Subject: Re: Why did my strip array slow down?
To: Byron Servies <bservies@pacang.com>
From: Greg Oster <oster@cs.usask.ca>
List: netbsd-users
Date: 11/08/2002 10:08:04
Byron Servies writes:
> Hi there!
> 
> I am having a serious performance problem with a raidframe
> device.  I was certain I had seen something like this on the list
> before, but failed to find appropriate threads while searching the
> netbsd site.
> 
> The problem, I believe, is with the raidframe stripe device
> (configuration and disklabel information below).  I had hoped
> that the raidframe geometry problem was in effect, but that does
> not appear that this is the case unless I have mis-read the
> PR.  Initially, transfer to the array was fine, but at some
> point after it passed through 40% full throughput dropped
> dramatically (some dumpfs, df info below)

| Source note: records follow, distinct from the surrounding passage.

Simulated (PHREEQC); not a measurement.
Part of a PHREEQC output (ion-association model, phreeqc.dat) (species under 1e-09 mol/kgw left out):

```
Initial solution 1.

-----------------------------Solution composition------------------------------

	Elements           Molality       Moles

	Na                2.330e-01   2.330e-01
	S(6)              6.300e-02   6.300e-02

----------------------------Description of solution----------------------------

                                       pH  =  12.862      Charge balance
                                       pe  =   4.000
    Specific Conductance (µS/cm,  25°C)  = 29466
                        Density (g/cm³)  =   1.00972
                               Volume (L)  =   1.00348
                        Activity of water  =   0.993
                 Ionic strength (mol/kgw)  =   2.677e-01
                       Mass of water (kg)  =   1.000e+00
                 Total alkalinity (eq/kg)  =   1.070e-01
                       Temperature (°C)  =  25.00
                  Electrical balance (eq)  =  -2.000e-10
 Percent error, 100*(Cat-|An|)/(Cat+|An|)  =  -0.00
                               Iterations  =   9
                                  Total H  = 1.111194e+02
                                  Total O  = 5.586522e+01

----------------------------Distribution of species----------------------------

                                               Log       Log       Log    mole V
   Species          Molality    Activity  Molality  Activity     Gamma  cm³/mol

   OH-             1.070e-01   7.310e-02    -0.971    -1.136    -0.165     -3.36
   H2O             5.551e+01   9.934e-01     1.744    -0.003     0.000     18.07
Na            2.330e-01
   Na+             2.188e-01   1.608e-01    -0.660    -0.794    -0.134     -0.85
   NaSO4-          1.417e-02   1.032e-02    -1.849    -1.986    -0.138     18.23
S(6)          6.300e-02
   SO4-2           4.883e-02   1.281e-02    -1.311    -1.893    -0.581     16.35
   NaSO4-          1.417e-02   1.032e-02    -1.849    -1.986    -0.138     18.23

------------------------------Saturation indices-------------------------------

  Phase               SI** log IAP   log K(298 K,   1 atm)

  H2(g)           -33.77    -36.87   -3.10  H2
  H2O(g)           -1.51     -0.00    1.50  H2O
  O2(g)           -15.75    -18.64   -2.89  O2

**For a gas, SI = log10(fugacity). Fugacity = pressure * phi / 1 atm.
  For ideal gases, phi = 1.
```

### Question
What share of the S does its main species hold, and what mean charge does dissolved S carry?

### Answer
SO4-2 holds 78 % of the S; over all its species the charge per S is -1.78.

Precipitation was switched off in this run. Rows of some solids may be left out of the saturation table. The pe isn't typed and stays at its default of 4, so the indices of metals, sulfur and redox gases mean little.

If you run a benchmark (e.g pkgsrc/benchmarks/bonnie) on the RAID set, 
what sort of performance do you see? 

> When I open a new ftp connection to my netbsd server and send
> a file to the raidframe device, transfer begins and then 
> immediately stalls for 10-20 seconds before continuing at a
> reduced but relatively normal rate.  

If you monitor the progress of the benchmark (e.g. with 'systat iostat', 
do you see those pauses as well?

> Using a non-raidframe device, transfer is very fast, as expected.

Hmm.

> My NIC is in full duplex mode and while I am receiving
> CRC errors occasionally from the tlp driver, I do not
> see them during ftp transfers. 

Hmm... do the NIC and the IDE controller share the same IRQ?
Are the drives on different IDE channels?
Are the drives reporting any sort of read/write errors?
Any sort of power-management on the drives?

> I am running kernel 1.6
> beta 2 on a 1.5.2 base; I was to upgrade to 1.6 this
> weekend, but I needed to complete this other operation
> (backup of another machine) to the raid device first.
> 
> If anyone has a pointers on what might be wrong or where
> I should be looking, I would appreciate it.
> 
> Byron
> 
> -- raid0.conf
> 
> START array
> # numRow numCol numSpare
> 1 2 0
> 
> START disks
> /dev/wd1h
> /dev/wd2h
> 
> START layout
> # sectPerSU SUsPerParityUnit SUsPerReconUnit RAID_level_0
> 63 1 1 0

Is this really 63?  63 might help scatter directory bits better, but 
I'm not sure it would be better than 64 for general performance.
(For a 32K write, for example, you'll be putting (at most) 31.5K on one
disk, and then have to do a separate IO for the remaining 0.5K to the other 
disk...  With an 8K write, even that could end up being split over both disks,
which could be slightly slower.   I'm not sure that this is the cause of the 
performance problems, but it probably isn't helping anything :( )

> START queue
> fifo 100
[snip]

Later...

Greg Oster